The Paradox of My Past: Foreign and Familiar | Teen Ink

The Paradox of My Past: Foreign and Familiar

June 14, 2012
By Cronkleton SILVER, Lincoln, Nebraska
Cronkleton SILVER, Lincoln, Nebraska
8 articles 0 photos 0 comments

Favorite Quote:
There is nothing to writing. All you do is sit down at a typewriter and bleed.


As I looked at the old building of Adoption Links World Wide, my past had never before seemed so real to me than at that moment. What I felt was at once alien and familiar. The hypotheticals and “what if’s” that had defined the research I had begun year ago were so authentic that they seemed to bring back memories that could not be grounded in any fact and yet filled me with an unjustifiable nostalgia nonetheless. After a year’s worth of research, after coming so far on a such a personal journey, I was unable to grab and turn a door handle a mere inch away from where I was standing. But with my tie straight, my hair combed, and my questions for the upcoming interview safely recorded in the notebook under my arm, I overcame my nerves and opened the door to the building. I would be walking into a session of Q and A that I would never, could never, forget.

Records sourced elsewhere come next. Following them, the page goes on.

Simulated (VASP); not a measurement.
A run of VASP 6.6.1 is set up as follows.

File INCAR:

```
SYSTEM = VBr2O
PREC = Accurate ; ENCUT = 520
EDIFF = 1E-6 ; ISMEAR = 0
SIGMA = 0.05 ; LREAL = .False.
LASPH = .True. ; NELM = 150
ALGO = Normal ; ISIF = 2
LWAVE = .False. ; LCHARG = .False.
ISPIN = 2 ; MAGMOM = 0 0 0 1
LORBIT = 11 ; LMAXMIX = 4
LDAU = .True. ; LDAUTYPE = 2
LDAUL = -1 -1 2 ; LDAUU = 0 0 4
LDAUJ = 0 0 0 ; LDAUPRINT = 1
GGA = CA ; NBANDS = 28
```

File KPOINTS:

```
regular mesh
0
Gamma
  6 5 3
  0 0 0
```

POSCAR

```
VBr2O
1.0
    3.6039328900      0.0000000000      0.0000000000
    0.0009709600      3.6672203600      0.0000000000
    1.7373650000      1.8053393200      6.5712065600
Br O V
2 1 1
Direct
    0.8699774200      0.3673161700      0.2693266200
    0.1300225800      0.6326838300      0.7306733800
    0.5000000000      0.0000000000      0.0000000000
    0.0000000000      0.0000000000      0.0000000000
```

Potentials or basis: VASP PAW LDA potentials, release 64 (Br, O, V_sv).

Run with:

If I’ve committed myself to anything in high school, it is finding out who exactly I am. The fact is I’m a former Vietnamese orphan adopted by a Western family after being left, sick, on the steps of an old abandoned church in Ho Chi Minh City. It was no big secret; my parents explained adoption to me as soon as I was old enough to comprehend it. But this simple fact was not satisfying and led me to the uneasy question of what being adopted actually meant in terms of my identity. Who am I?

In the search of identifying who I am, I first needed to realize who I could have been. So when a research project was assigned during class one day I saw an opportunity. I would do my project on Vietnam and adoption.
The most important step in the project’s completion was an interview I conducted about three years ago. The woman I had interviewed was Cheryl Murry, the same woman who had personally brought me back to the United States from Vietnam. She worked as director for Adoption Links World Wide- the organization my parents used to facilitate my own adoption- and was excited to answer some questions I had about my home country.

Cheryl described images of the country’s natural beauty; the deeply verdant flora contrasting so naturally with the hues of deepest blue in the surrounding rivers and streams, as well as the images of the poverty that continues to scar the nation; the skinny, determined man trudging to the local market to provide for his family.

The interview opened a door into a past that may forever remain a mystery. There are many unanswered questions, and many will remain unanswered, but, thanks to Cheryl, I have some pieces from which I can begin to construct a picture. That is what my project turned out to be; the attempt at a painting, a compilation of facts, figures, and unjustified nostalgia constructing a picture what could have been my life. By researching Vietnam as it existed in my past, I can put into perspective its role in my life today.